The relationship between the long-run real interest rate and potential output:
A. is direct.
B. is inverse.
C. is constant since the long-run real interest rate is primarily determined by risk.
D. depends on the actions of central bankers.
Answer:
Keeping interest rates stable is:
A. the most important goal for a central bank.
B. a key goal, because stable interest rates will result in all other goals being achieved.
C. a secondary goal for central banks.
D. not a goal of the central bank.
Answer:
The Fed will make a discount loan to a bank during a crisis:
A. no matter what condition the bank is in.
B. only if the bank is sound financially and can provide collateral for the loan.
C. but if the bank doesn’t have collateral the interest rate is higher.
D. only if the bank would fail without the loan.
Answer:
If the Fed decides to maintain a fixed euro/dollar exchange rate when they sell euros:
A. there will be pressure on domestic interest rates to increase.
B. the domestic money supply will increase.
C. this will increase banking system reserves.
D. they will have to impose capital controls.
Answer:
Consider the following: an investor in the U.S. is pondering a one-year investment. She
can purchase a domestic bond for $1,000 that has an interest rate of i or she can
purchase a bond in England for 1,500 British pounds (£) that pays an interest rate of if.
The current exchange rate is $1.50/£. She considers the bonds to be of equal risk. If i =
if, the expected returns are not equal. What do you know?
A. The exchange rate is fixed between the U.S. and Britain
B. The bonds initially sold for different prices
C. Arbitrage doesn’t work
D. The exchange rate must be flexible
Answer:
Which of the following statements is most correct?
A. Managers, directors, and stockholders almost always share the same interest.
B. Managers’ and directors’ interests often conflict with stockholders’ interest.
C. Managers and stockholders have the same interests, but this usually conflicts with
the interests of directors.
D. Directors and stockholders have the same interests, but this usually conflicts with
the interests of managers.
Answer:
The bond demand curve slopes downward because:
A. at lower prices the reward for holding the bond increases.
B. as bond prices fall so do yields.
C. as bond prices fall bonds are less attractive.
D. as bond prices rise yields increase.
Answer:
A change in the interest rate:
A. has a smaller impact on the present value of a payment to be made far into the
future than on one to be made sooner.
B. will not make a difference in the present values of two equal payments to be made at
different times.
C. has a larger impact on the present value of a payment to be made far into the future
than on one to be made sooner.
D. has a larger impact on the present value of a bigger payment to be made far into the
future than on one of lesser value.
Answer:
Executive board members of the European System of Central Banks are appointed by:
A. a committee made up of bank presidents in the member countries.
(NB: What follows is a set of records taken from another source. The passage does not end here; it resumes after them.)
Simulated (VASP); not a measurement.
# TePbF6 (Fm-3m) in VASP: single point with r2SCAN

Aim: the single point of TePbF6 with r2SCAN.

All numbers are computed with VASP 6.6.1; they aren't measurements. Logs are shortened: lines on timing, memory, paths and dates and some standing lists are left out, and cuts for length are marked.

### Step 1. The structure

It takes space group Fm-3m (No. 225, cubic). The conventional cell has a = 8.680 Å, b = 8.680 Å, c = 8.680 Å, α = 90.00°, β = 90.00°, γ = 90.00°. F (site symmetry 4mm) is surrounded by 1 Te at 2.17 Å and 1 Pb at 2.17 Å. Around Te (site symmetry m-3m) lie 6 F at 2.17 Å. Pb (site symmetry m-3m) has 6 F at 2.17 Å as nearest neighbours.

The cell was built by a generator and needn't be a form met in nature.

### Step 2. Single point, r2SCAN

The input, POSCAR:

B. a committee made up of heads of state of member countries.
C. the finance ministers of member countries.
D. the directors of the National Central Banks.
Answer:
What is the present value of $500 promised four years from now at 5% annual interest?
A. $411.35
B. $400.00
C. $607.75
D. $520.00
Answer:
Tom buys a futures contract for U.S. Treasury bonds and on the settlement date the
interest rate on U.S. Treasury bonds is lower than Tom expected. Tom will have:
A. lost money on his long position.
B. gained money on his long position.
C. lost money on his short position.
D. gained money on his short position.
Answer:
Potential output depends on all of the following except:
A. technology.
B. the number of firms in the economy.
C. the size of the capital stock.
D. the number of people who can work.
Answer:
The European Central Bank’s equivalent of the Fed’s open market operations (OMO)
is:
A. very similar to the Fed’s OMO in that they are highly centralized.
B. dissimilar to the Fed’s OMO in that the operations are conducted at all 18 of the
National Central Banks simultaneously.
C. similar to the Fed’s OMO in that they accept only U.S. Treasury securities in their
refinancing operations.
D. dissimilar to the Fed’s OMO because fewer banks participate in the auctions of the
securities.
Answer:
The reduction in transaction costs provided by financial intermediaries benefit:
A. small borrowers and small savers.
B. large borrowers but not small savers.
C. society in the net, but small savers bear much of the cost.
D. small borrowers but not small savers.
Answer:
Financial markets do not function as well as they could due to:
A. the fact that banking is highly monopolized.
B. the cost of obtaining information can be high.
C. regulation by governments.
D. fluctuations in the inflation rate.
Answer:
A $1,000 face value bond purchased for $965.00, with an annual coupon of $60, and 20
years to maturity has a:
A. current yield and coupon rate equal to 6.22% and a coupon rate above this.
B. current yield equal to 6.22% and a coupon rate below this.
C. coupon rate equal to 6.00% and a current yield below this.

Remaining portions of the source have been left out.